In didFinishLaunchingWithOptions:

application.registerUserNotificationSettings(
  UIUserNotificationSettings(
    forTypes: [.Alert, .Sound, .Badge], 
    categories: nil
  )
)

This will prompt the user for permission to see notifications, except instead of coming from a backend server, they'll be generated locally on the device.

Schedule a Local Notification

After we get the didRegisterUserNotificationSettings callback, we're ready to schedule a notification. We use the UILocalNotification class to configure all the aspects of how the notification will look and behave:

func landSpaceship() {
  autopilotPerformAction(.LandShip)

  let landingTime = 30.0 // in seconds

  let n = UILocalNotification()

  n.alertTitle = "Spaceship Landed!"
  n.alertBody = "Good news everyone! Our ship has successfully landed."

  n.timeZone = NSCalendar.currentCalendar().timeZone
  n.fireDate = NSDate(timeIntervalSinceNow: landingTime)
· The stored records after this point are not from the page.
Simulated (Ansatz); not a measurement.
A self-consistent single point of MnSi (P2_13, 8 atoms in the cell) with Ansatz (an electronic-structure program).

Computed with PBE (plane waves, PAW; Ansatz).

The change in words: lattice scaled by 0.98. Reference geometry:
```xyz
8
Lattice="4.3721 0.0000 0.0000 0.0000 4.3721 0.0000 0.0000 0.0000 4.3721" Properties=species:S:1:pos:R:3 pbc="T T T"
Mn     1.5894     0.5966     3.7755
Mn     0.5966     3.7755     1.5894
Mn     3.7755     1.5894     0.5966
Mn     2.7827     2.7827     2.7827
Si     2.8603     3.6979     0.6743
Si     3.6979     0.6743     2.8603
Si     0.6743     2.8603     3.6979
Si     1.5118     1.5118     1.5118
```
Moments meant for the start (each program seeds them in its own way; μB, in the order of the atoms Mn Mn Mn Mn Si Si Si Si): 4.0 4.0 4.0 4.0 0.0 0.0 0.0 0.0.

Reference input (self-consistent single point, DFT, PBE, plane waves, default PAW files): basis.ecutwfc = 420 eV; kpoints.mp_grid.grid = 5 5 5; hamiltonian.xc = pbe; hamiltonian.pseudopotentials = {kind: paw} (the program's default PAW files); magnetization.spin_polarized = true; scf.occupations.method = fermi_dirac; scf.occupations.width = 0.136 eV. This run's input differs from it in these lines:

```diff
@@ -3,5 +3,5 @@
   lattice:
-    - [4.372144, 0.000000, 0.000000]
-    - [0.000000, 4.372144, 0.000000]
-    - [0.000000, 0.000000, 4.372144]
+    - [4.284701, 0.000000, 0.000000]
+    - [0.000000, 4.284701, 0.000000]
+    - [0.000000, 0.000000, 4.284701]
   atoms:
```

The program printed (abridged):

  UIApplication.sharedApplication().scheduleLocalNotification(n)
}

Gesture Recognizers are an powerful way to build interactions into your app. Let's look at the basics with a couple of example use cases:

Two Finger Long Press

Here we'll build a gesture that fires when the user touches the screen with two fingers for 1 second.

func handleLongPressGesture(gr: UILongPressGestureRecognizer) {
  sendHeartbeat()
}

let longPressGR = UILongPressGestureRecognizer(
  target: self, 
  action: "handleLongPressGesture:"
)

// we allow user some 'wiggle' so the recognizer
// doesn't fail if they move slightly while touching

longPressGR.allowableMovement = 80

longPressGR.minimumPressDuration = 1 // in seconds
longPressGR.numberOfTouchesRequired = 2

digitalTouchView.addGestureRecognizer(longPressGR)

Make a View Draggable

Ever wanted to enable a view to be dragged around the screen? A pan gesture recognizer does the trick:

func handlePanGesture(gr: UIPanGestureRecognizer) {
  guard gr.state != .Ended && gr.state != .Failed else { return }

  gr.view!.center = gr.locationInView(gr.view!.superview!)
}

let panGR = UIPanGestureRecognizer(
  target: self,
  action: "handlePanGesture:"
)

panGR.minimumNumberOfTouches = 1
panGR.maximumNumberOfTouches = 1

moveableView.addGestureRecognizer(panGR)

iOS has had support for hardware keyboard shortcuts for a while now. New in iOS 9, Apple has made some great improvements to how apps can take advantage of them. Your app can now register keyboard shortcuts per view controller, and all currently valid shortcuts will be neatly
summarized when the user brings up the new keyboard shortcuts view.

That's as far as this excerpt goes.